Category Archives: Haydn

Great Music for Great Words

Program Notes for December 1, 2018 Concert, by Loann Scarpato

An image of the first edition of the King James Bible, 1611

Any list of English-language masterpieces would need to include the King James Bible, the plays of Shakespeare, and Milton’s Paradise Lost.

The music on this program was composed to accompany passages, spoken and sung, from these literary Everests.

Paradise Lost, first edition

A portrait of Shakespeare from the First Folio edition of his play

Gerald FINZI (1901-1956): Suite from “Love’s Labour’s Lost,” Opus 28b

Composition of the Suite
This began as incidental music for a 1946 BBC radio broadcast of Shakespeare’s play. Designated Finzi’s Opus 28, it was scored for a studio orchestra of sixteen instruments. Normally a slow and methodical composer, Finzi had only three weeks to execute the commission. He managed to finish it just in time — at 4:00 AM the day before the performance! Its transparent textures and articulation show that the composer was thinking of what would carry well through the studio microphones out onto the air. He composed additional music a few years later for an open-air staged version that needed musical coverage for the play’s many entrances and exits. Later yet he published four songs from the play for solo voices as Opus 28a and the present ten-movement suite for orchestra as Opus 28b. He explicitly expected theater directors to pick and choose from the movements those that best suited their productions.

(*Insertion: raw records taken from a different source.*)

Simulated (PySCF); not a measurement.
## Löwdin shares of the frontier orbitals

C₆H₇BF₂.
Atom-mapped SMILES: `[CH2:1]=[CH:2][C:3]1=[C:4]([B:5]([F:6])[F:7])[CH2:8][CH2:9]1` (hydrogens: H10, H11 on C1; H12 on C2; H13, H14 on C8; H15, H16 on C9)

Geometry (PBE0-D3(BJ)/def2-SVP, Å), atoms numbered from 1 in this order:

The First Folio edition of Love’s Labour’s Lost

When Finzi arranged the Suite for concert performance, the need for balance and contrast among the movements overrode the chronology of the play. Still, it’s possible to find the correspondences between musical passages and specific events in the drama. These major characters are personified at different places in the music:

  • Ferdinand, the idealistic King of Navarre, and his lords
  • The sharp-witted Princess of France and her ladies
  • Armado, a “fantastical Spaniard,” a broadly comic figure
  • Moth, Armado’s saucy page
  • Holofernes, a long-winded schoolmaster

The plot of the play
Watch a tongue-in-cheek animated synopsis:

Ferdinand and the men of his court have sworn to abstain from the company of women for three years in order to devote themselves to intellectual pursuits. He’s forgotten that the Princess of France is coming on a diplomatic visit as an emissary of her father, the aged French monarch. When she and her ladies arrive, Ferdinand and his lords fall deliriously in love with them and try to weasel out of their vows. Hypocritical Armado is the worst of all, and his impudent page Moth mocks him at every turn. The ladies are equally infatuated. There follows a typical Shakespearean comedy of mistaken identities, misdirected love letters, overheard soliloquies, a masked ball, and a play-within-a-play, mixing low humor with high-minded, even noble, sentiments. But this comedy ends on an unusually serious note when the Princess is recalled to France by news of her father’s death. On parting, all agree to meet again in a year, if their loves endure. No wedding marches end this comedy, only two minstrel songs as the characters file offstage.

The musical program
No. 1 / “Introduction”: The opening brass fanfare is a flourish to welcome the Princess of France. The noble, gracious music that follows depicts Ferdinand’s court. A twisting, divided cello theme belongs to the “fantastical Spaniard” and troublemaker Armado.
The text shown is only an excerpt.